Substitute the number of your post for 819, of course. The poster’s IP address is the sixth field.

If your blogging software records little other than the date and time of the message, you’ll have to rely on your Apache logs. On my server, the logs are at /var/log/apache, stored in files with names like access.log, access.log.1, and access.log.2.gz. They are archived weekly, with anything older than two weeks compressed using gzip.

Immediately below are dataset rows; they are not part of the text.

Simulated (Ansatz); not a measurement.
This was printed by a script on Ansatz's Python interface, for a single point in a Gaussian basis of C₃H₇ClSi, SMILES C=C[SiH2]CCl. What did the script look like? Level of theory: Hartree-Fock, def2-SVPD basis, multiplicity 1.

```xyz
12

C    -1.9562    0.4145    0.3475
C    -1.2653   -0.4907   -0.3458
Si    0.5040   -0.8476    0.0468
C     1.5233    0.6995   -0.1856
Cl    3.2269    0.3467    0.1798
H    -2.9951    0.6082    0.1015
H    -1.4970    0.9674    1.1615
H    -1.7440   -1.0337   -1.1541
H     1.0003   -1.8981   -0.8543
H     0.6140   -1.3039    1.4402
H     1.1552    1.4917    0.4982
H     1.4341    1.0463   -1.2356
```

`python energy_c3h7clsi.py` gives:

All of b2’s comments are posted using a file called b2comments.post.php. So one command can turn up all the comments posted on my blog in the past week:

cat /var/log/apache/access.log | grep b2comments.post.php

You can narrow it down by piping it through grep a bit more. For instance, I knew the offending comment was posted on 10 November at 7:38 pm.

cat /var/log/apache/access.log | grep b2comments.post.php | grep 10/Nov/2003

Here’s one of my recent troublemakers:

24.26.166.154 – – [10/Nov/2003:19:38:28 -0600] “POST /b2comments.post.php HTTP/1.1” 302 5 “https://dfarq.homeip.net/index.php?p=819&c=1” “Mozilla/5.0 (X11; U; Linux i686; en-US; rv:1.5) Gecko/20031007 Firebird/0.7”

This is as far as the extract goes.